Assets such as buildings and bridges are typically maintained when something goes wrong or according to preventative maintenance schedules. This is risky and inefficient as maintenance is either too early or too late. Structural Health Monitoring (SHM) is a condition-based technology to monitor infrastructure using sensing systems.Data61 has been working with Transport for New South Wales to develop SHM systems to monitor the structural conditions of the iconic Sydney Harbour Bridge and other small bridges in Sydney. We have also developed machine learning techniques to detect road pavement potholes and monitor machinery assets such as building HVAC systems and ship engines.
Damage Detection in Civil Structures
Data61 has patented a machine learning technique that identify damage on civil infrastructures like bridges using only data from healthy conditions of the structures. It is described in the framework in the figure below. The technique fuses healthy vibration data collected by sensors (e.g. accelerometers) instrumented in the bridge to model the bridge normal behaviour. By looking at how different newly collected data are from the normality model, anomalies or damage can be identified.

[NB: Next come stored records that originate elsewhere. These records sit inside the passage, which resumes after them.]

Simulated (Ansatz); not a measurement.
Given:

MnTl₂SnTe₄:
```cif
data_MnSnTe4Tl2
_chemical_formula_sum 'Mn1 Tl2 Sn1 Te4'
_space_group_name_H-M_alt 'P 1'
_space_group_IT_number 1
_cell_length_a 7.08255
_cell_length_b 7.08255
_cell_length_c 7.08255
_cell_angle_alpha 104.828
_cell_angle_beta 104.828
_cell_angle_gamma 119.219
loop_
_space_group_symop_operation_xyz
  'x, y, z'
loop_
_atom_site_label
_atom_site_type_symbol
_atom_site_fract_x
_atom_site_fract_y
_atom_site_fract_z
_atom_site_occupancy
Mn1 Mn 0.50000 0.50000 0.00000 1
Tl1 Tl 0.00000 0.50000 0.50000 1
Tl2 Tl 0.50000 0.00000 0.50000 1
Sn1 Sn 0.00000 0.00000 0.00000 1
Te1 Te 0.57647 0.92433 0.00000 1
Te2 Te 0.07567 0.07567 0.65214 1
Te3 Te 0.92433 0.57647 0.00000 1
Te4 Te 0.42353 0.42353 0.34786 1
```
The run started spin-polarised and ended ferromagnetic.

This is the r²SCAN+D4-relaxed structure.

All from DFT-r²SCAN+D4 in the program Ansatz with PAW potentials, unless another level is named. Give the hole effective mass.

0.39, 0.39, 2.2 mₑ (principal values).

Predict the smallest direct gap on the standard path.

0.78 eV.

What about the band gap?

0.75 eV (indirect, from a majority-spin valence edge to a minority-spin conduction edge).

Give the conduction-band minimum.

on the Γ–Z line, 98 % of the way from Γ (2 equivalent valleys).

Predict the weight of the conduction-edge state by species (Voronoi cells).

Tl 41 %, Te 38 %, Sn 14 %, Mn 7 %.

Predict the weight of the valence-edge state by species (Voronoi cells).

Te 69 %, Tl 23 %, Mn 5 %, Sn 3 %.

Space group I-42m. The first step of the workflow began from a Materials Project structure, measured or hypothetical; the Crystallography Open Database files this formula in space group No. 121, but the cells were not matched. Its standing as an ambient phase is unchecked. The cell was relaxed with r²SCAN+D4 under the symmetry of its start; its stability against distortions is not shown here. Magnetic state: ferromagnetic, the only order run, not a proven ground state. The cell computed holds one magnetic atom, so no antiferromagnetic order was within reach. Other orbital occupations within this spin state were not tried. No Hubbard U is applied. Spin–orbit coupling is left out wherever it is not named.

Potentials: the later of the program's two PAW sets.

The technique has been used to monitor the Sydney Harbour Bridge. In this case study, the bridge asset manager required a way to remotely monitor each of the 800 structural jack-arch supports under the bridge deck. The objective is to provide early warning of any problem so that preventative maintenance can be carried out without disrupting road users. In addition, a business goal was to extend the life of the asset without a significant increase in maintenance expenditure. Current practise involves a visual inspection once every two years and some jack arches are very difficult to access.
Data61 have developed and implemented a large scale SHM system that uses 2,400 sensors to continuously monitor each of these 800 structural components. The system continuously monitors the sensor data, applies machine learning and other data analysis to detect anomalous behaviour. A web-based application (see figure below) is provided that shows current bridge condition and specific bridge components warranting closer inspection. When early signs of a problem are detected, email and text message alerts are sent to the asset manager and bridge inspector so that an inspection can be scheduled. This SHM system was awarded “The Most Practical SHM Solutions for Civil / Mechanical Systems Award” at IWSHM - the 10th International Workshop on SHM in 2015 (a top conference in SHM).
Besides we also instrumented and monitored the two other bridges in Sydney, including a cable-stayed bridge as shown below.
The technique is generic and can be extended to detect anomalies in other assets or application domains. We have used a similar technique for road condition assessment using sensors mounted in vehicles. The technique was successfully validated in a trial using school buses in Wollongong. Moreover, we have also worked on fault detection in machinery assets such as building HVAC systems and ship engines.